Rates got within .125% of all-time record lows briefly Tuesday as mortgage bonds rallied a third straight day. This happened because Greek Prime Minister George Papandreou said he wanted to let his people vote on further austerity measures that are a condition of the EU’s bailout plans for weaker Eurozone countries like Greece.
Mortgage bonds (FNMA 3.5% coupon) ended down 5 basis points today—pushing rates up slightly—following this afternoon’s Fed policy statement confirming their September 21 pledge to continue supporting low rates.
The Fed isn’t doing this with new quantitative easing. They’re reinvesting proceeds from existing mortgage holdings as a strategy to keep rates low.
Nevertheless, there are rumors that the Fed may do QE3 in 2012. At today’s post-Fed meeting press conference, Bernanke kept that door open in case of emergency, but I think their existing strategies will be sufficient medium-term—and barring any global economic emergencies.

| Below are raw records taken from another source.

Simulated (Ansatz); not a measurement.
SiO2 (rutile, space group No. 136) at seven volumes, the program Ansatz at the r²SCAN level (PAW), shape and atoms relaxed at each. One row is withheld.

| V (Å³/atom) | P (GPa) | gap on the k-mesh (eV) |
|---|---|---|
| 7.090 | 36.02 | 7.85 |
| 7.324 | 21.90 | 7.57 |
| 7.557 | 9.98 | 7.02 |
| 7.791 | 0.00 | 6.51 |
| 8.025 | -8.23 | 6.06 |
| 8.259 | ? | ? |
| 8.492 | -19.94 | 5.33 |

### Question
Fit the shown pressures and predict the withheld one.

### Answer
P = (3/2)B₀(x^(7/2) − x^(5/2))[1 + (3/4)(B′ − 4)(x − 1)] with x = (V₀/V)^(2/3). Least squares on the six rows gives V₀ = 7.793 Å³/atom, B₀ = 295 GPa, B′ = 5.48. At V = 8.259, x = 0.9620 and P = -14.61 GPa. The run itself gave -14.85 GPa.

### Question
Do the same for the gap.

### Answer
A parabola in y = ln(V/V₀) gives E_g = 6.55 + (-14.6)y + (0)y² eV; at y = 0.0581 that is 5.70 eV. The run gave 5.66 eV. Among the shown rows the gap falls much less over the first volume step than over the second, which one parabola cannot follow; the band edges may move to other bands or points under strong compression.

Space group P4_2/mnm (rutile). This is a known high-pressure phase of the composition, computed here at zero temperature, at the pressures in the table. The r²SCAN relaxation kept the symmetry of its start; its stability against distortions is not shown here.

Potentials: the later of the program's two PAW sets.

In any case, borrowers must be ready to seize low rates as they come then go just as fast—this week and every week.
The way to capture rate lows is explained in this piece I wrote for Mortgage News Daily two weeks ago. If you’re a rate shopper and you read nothing else, read this piece: How To Shop For A Mortgage.
As for Papandreou’s move, EU leaders will hold emergency talks with him in Cannes, France tonight, ahead of tomorrow’s European Central Bank meeting—the first with new ECB head Mario Draghi—and also tomorrow/Friday’s G20 summit.